We Have Nothing to Negotiate
The Real News speaks to Egyptians in Cairo’s Tahrir Square
DANYA NADAR (VOICEOVER), TRNN: On February 1, the March of a Million rally, estimating well over a million people across Egypt, continued for its eighth day, demanding for President Hosni Mubarak to step down and end his 30-year rule.
AYMAN MONGED, EGYPTIAN CIVILIAN: The march today was very large, it was impressive, but also very well organized. I think it was by far the largest march in this, what people they have called the "revolution", so far. There was more than a million people marching in Cairo, and in Alexandria as well the number was very large, maybe not a million, but not much less than that. It was jubilant. People felt strong by their numbers, felt strong by their unified message. They felt very strong that there was no leadership giving them direction, and they felt very comfortable with each other. If you were there today, you would have seen people from all walks of life. You’d see very rich people, very poor people, very well-educated people, people from all over the Delta, people from Mansoura, from Banha, from everywhere. Even without the train service, without the bus service, they managed to get into Cairo with a lot of difficulty. They left at dawn to get to Cairo. The mood was very positive. It was very peaceful.
NADAR: As night fell, President Hosni Mubarak addressed Egyptians on national television and stated that over the coming months his primary responsibility is security and independence of the nation, and to ensure a peaceful transfer of power in circumstances that protect Egypt and Egyptians and allow handing over responsibility to whoever the people choose in the coming presidential election. Soon after President Mubarak ended his speech, President Obama urged that the transition begin immediately.
BARACK OBAMA, US PRESIDENT: It is not the role of any other country to determine Egypt’s leaders. Only the Egyptian people can do that. What is clear, and what I indicated tonight to President Mubarak, is my belief that an orderly transition must be meaningful, it must be peaceful, and it must begin now. Furthermore, the process must include a broad spectrum of Egyptian voices and opposition parties, it should lead to elections that are free and fair, and it should result in a government that’s not only grounded in democratic principles but is also responsive to the aspirations of the Egyptian people.
NADAR: While some Egyptians have accepted President Mubarak’s offer for a transition and maintain that all voices–including that of the present government–remain included, others do not concede to any negotiation with the current regime.

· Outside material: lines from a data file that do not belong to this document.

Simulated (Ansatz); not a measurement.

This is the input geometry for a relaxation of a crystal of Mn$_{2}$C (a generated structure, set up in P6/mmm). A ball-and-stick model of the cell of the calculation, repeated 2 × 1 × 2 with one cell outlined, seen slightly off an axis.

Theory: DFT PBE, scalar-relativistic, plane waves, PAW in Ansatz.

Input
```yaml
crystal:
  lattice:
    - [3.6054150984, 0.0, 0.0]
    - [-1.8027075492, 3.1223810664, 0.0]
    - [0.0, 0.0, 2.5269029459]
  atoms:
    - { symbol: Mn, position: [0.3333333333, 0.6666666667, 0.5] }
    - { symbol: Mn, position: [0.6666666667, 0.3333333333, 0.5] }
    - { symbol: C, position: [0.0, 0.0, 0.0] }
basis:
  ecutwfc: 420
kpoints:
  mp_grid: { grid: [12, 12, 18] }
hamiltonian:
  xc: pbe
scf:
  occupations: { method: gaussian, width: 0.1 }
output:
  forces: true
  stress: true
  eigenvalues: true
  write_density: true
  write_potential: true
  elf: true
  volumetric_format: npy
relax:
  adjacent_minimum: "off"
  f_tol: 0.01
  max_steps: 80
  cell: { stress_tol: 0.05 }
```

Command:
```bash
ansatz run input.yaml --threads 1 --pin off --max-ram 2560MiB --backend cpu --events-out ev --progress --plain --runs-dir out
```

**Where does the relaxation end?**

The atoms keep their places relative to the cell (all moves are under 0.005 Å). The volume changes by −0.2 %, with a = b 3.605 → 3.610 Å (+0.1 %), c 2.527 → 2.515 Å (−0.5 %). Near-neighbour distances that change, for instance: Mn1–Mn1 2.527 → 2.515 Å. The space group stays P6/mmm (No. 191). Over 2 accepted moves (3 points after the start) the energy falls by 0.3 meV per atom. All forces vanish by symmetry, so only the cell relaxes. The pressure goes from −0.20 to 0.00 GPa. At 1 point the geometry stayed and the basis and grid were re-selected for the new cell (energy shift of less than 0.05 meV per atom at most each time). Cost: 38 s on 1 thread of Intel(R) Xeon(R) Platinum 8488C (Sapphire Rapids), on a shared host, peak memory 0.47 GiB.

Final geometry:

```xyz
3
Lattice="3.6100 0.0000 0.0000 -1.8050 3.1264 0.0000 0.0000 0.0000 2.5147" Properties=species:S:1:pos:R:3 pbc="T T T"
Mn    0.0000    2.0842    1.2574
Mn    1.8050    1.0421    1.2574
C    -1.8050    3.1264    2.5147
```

AMR HAMZAWY, DIRECTOR, CARNEGIE MIDDLE EAST CENTER: Mr. [Mohamed] ElBaradei does not represent everyone. I mean, he is a representative figure for some, but it’s not ElBaradei who speaks on behalf to everyone. I mean, the people who are demonstrating out there–these are millions of Egyptians–have raised very clear demands, and President Mubarak has not addressed all of them–how to manage to transition to democracy while keeping some elements of the current regime intact to manage a safe transition, and how to get enough of the news, which has been–. That’s what’s unique about this. The big question is: can we read these procedures with President Mubarak leading on behalf of the regime? And why is our position stands where it is, raising its demands? Can we enter into a credible dialog on these procedures with him? Or can we do it more peacefully, more safely, more optimistically with someone else, like the vice president, Omar Suleiman, who enjoys the trust of the military establishment? And everyone here in Egypt trusts the military establishment [inaudible] And it’s extremely [inaudible] to see where to go from here.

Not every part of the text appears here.